The other day I passed Button Snap cottage, former home of Charles Lamb. It was a glorious Summer day and I’d taken the afternoon off to go for a proper long walk out into the countryside. Outside the cottage is a relief (a kind of cameo in an oval, about three feet high) of the early 19th century essayist, together with a little sign telling the world who this sensitive, slightly dandyish figure was. (He was a pal of, and rather overshadowed by, Wordsworth, Coleridge and Shelley, now best remembered for his 1807 Tales from Shakespeare and for being quoted at the start of To Kill a Mockingbird: “Lawyers, I suppose, were children once”.) I paused to admire his memorial – and to think how long it had been since I had last been here.

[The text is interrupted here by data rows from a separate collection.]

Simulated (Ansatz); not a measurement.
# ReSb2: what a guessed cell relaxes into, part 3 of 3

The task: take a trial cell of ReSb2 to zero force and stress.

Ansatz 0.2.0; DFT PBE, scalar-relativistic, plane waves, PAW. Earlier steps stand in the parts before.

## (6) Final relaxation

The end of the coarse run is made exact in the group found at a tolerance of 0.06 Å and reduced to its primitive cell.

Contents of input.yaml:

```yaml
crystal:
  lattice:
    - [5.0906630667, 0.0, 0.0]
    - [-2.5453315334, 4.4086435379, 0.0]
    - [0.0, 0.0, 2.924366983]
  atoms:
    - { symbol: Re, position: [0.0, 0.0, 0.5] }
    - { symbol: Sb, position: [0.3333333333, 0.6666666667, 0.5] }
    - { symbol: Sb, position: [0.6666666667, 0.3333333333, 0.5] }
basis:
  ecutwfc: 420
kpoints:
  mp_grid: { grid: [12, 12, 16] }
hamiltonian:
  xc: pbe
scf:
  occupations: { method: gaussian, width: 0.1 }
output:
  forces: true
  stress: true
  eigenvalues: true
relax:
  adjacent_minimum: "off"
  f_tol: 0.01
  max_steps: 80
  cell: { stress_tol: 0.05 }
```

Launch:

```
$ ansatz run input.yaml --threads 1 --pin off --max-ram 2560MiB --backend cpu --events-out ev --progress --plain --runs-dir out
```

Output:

The answer was 45 years. I had been 17 when I last stood here admiring the same piece of art and its literary subject. As I did so, I remembered vividly, I had dreamt of doing something really amazing with my life.

Oh, well. Life turned out to be infinitely more difficult than my teenage self thought it would be.

Love, for example: finding it, keeping it, nurturing it. Passion and good intentions simply weren’t enough.

Art, too. At 17, I could sit down and words would flow. Looking back, the stuff I wrote then was terribly naïve, though it certainly showed talent: even writing badly in the style of James Joyce takes ability. But turning raw talent into genuinely top-class stuff that touches loads of one’s fellow human beings ain’t easy.

I had no clue how the world of work operated. At the time, it seemed monstrous – my father hated his job, but belonged to a generation that put up and shut up. Post-hippie voices (it was 1971) were whispering that the best thing to do would be to drop out and avoid it altogether. I didn’t, but it would take a long time to get positive about the working world, and see it as an opportunity not a chore.

Looking back at the adolescent I was then, my overpowering thought is of how gullible I was. How easily I was led by people who talked a good talk, who invited me into their ‘games’ of victim, rescuer or persecutor. I had little understanding of human weakness, in myself and others, and thus little understanding of strength and the need for it.

Still… Standing here again, I didn’t feel the need to beat myself up for all these failings and the cock-ups that would result from them. Lamb himself (I discovered via Google when I got home) had a pretty up-and-down life. Time to head on and enjoy the rest of my beautiful walk.